JBN: – Who do you find yourself listening to these days?

PL: – I really listen to everything, Duke Ellington, Astor Piazzolla, Django Reinhardt, Trio Rosenberg, Paco De Lucia, H. V. Lobos, a lot of classical music and, mostly, classical guitarists as Andres Segovia, Roland Dyens, Julian Bream, Dusan Bogdanovic.

JBN: – What is the message you choose to bring through your music?

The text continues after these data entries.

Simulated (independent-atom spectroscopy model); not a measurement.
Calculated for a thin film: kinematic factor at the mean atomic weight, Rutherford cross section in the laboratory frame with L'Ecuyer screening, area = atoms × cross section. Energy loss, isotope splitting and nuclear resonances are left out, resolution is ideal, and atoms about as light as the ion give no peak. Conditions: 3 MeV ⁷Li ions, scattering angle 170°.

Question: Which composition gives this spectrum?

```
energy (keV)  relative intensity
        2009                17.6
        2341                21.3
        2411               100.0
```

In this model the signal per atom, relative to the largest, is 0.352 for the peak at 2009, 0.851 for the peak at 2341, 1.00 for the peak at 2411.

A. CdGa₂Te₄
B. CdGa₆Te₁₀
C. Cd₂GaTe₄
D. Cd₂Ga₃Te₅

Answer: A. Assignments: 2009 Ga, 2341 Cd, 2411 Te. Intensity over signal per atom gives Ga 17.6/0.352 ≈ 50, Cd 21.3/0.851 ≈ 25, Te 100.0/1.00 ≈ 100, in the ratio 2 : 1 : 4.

PL: – Passion must be the driving motor to face personal challenges and the comparison with the reality of the musical art. To support this journey, education is as important as passion, the technique, the mastery of the instrument and the harmonic knowledges that are the supporting structure for those who take up this career. I have always believed in the emotions and I have exploited my technical knowledge to be able to reach my goals. Stylistic and artistic references are important for your own education but, when you feel it, you should abandon yourself to your needs and share your own way to feel the music without being the copy of anyone. I express this concept in the hit “Rumba from Laerte”, that is dedicated to my country: “It is a heartfelt message to all the musicians to express their art: In every place music can be born”.

JBN: – Let’s take a trip with a time machine, so where and why would you really wanna go?

PL: – I would use the time machine to go back to the first half of the 20th century just to meet and see Django Reinhardt playing live, the artist that has influenced my musical path. It would be fantastic!